What do I mean? Well, if a metaphor or simile is not logically sound then it lands like a lame joke. With crickets. Though “a metaphor is a bird without fins” may sound profound, unless an explanation is included for why a bird would have fins in the first place, the idea just leaves the reader confused. Another thing to consider is tone. Similes and metaphors must match the tone of the rest of the piece. The simile “Clara held her boyfriend’s love in her hand like a bloody dagger” wouldn’t really fit in a romantic comedy. Similes and metaphors can easily change the tone of a piece, too. The difference between “Clara held the weapon of her boyfriend’s love in her hand” and “Clara held the butterfly of her boyfriend’s love in her hand” is only one word.

 

April ‘Poetry’ Slam: Microprose

Charles Dickens was paid by the word, and it shows. I mean, if you’ve ever read Oliver Twist, we bet you found yourself wondering if all those words were really necessary to move the story forward. It’s a question we should all face every day while editing our own work, to be honest: why all these words? How can we tell our story without forcing the reader to slog through a whole bunch of extra text and without losing the essence or the voice? This month, instead of looking for ways to flesh out your writing, we’ll be talking about ways to trim it down – just in time for the first grid of our monthly microprose challenge! Learn more from Christine here.

Prompt Up!

Prompt Up is our optional weekly writing prompt for the fiction|poetry challenge! Here’s how it works: we choose a sentence prompt from last week’s winning nonfiction post and announce it in the kickoff. It’s your job to use that prompt in your poem or story and then run with it. The prompt is just a springboard, though: feel free to use it as your first sentence, move it, change it, or float it down to other territories.

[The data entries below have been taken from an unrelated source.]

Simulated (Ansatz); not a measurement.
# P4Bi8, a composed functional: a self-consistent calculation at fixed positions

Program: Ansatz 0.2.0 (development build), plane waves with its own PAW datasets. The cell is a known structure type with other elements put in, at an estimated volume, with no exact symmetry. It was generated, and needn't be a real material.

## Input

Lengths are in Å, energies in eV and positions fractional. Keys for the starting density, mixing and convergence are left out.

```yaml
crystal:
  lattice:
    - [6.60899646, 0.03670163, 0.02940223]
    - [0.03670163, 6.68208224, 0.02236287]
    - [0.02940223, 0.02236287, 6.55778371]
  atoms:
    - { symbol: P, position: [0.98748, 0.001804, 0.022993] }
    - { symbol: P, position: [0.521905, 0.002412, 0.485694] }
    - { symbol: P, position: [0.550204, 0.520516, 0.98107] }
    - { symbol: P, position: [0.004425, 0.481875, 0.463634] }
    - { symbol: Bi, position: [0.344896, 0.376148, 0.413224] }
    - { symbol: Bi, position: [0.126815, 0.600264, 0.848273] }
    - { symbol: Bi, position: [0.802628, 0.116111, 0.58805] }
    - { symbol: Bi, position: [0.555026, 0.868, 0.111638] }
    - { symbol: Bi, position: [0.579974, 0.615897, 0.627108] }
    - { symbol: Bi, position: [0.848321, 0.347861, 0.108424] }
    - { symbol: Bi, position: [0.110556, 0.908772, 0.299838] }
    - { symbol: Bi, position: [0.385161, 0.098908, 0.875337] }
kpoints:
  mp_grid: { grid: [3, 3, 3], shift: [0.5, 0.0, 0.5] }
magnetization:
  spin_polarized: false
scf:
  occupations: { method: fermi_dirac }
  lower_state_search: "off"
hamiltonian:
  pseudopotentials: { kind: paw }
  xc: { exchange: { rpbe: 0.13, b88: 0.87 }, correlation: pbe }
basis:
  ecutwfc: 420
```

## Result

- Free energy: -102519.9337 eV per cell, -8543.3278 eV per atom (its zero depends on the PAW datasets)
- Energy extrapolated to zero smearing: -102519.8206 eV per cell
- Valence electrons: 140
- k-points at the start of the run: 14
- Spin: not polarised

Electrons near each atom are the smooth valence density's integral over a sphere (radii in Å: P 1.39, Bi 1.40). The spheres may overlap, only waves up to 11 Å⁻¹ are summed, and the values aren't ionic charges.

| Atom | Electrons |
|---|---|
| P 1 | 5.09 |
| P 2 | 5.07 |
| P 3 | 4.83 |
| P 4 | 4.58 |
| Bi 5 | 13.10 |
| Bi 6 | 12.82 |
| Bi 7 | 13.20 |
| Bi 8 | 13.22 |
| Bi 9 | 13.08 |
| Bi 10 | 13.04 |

This week’s Prompt Up comes to us from Laissez Faire’s post, In Between the Blurred Lines. It is: “They freaked me out.”

How to submit and fully participate in the challenge:

Basic YeahWrite guidelines: 750 word limit; your entry can be dated no earlier than this past Sunday; fiction or poetry only.

1. In the sidebar of this week’s post, please grab the code beneath the fiction|poetry badge and paste it into the HTML view of your entry;
2. Follow the Inlinkz instructions after clicking “add your link” to upload your entry to this week’s challenge grid;
3. Your entry should appear immediately on the grid if you don’t receive an error message;
4. Please make the rounds to read all the entries in this week’s challenge; and
5. Consider turning off moderated comments and CAPTCHA on your own blog.

Submissions for this week’s challenges will close on Wednesday at 10pm ET. Voting will then open immediately thereafter and close on Thursday at 10pm ET. The winners, as always, will be celebrated on Friday.

Thank you for sharing with us your hard work! Good luck in the challenge…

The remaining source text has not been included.